Governor hopes to restore Idaho ag research funding
By SEAN ELLIS
BOISE -- Gov. Butch Otter told Idaho Farm Bureau Federation members he would like to eventually restore the $5 million in agricultural research funding that was cut during the economic downturn.
Faced with dwindling revenues, the state cut $5.69 million in funding to University of Idaho for ag research and extension the past several years. That amount doesn't include a one-time holdback of $7.3 million.
Addressing dozens of farmers and ranchers from across the state Dec. 4 during IFBF's annual conference, Otter said it was a goal of his to restore that funding.
At the governor's urging, the Idaho Legislature last year increased the university's $22.5 million ag research and extension budget by $300,000. But Otter wants the full amount restored.
"I feel obligated to try to get them whole because I see the great job they're doing," he said.
Otter noted that major ag companies, such as Nunhems, which moved its world headquarters to Idaho, came to the state in large part because of the top-notch university research system that exists here.
"I don't want that bet to go unrewarded," he said, calling ag research an investment in Idaho's future.
During the economic downturn, three UI research stations faced possible closure, including the 200-acre Parma Research and Extension Center in southwestern Idaho, which performs a wide variety of research.
IFBF, county Farm Bureaus, and other private industry groups formed a coalition that raised funding for the stations that helped keep them open.
Otter said those groups have done a great job of helping defer the cost of research and he singled out the partnerships that have allowed the Parma center to remain open.
The center receives about $80,000 a year from the Treasure Valley Ag Coalition and UI and J.R. Simplot Co. have a five-year agreement that provides the station with $1.5 million in exchange for giving Simplot access to 50 acres for field crop research.
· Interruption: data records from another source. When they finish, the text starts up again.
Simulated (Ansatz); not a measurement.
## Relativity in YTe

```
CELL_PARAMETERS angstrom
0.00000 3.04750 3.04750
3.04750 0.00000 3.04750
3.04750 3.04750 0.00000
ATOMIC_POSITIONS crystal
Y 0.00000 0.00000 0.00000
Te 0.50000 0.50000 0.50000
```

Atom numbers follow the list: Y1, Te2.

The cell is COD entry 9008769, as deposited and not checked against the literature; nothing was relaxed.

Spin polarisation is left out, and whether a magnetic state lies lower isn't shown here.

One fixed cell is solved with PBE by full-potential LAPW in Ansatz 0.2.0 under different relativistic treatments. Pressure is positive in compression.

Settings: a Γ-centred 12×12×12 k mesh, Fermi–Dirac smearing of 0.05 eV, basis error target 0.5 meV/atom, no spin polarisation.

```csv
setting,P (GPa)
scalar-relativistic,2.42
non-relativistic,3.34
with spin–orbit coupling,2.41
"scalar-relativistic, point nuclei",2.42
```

Otter's comments were welcome news to Farm Bureau members, including Caldwell farmer Sid Freeman, whose question prompted the governor's remarks on ag research.
"There's too much riding on that Parma research center to close it," said Freeman. "You heard what he said: It's an investment for our future. It's a good business decision to get that (funding restored) as fully as possible.
"I understand he can't make any commitments, and we don't know how revenues are going to come in, but it's encouraging to know that's in the forefront of his mind," he said.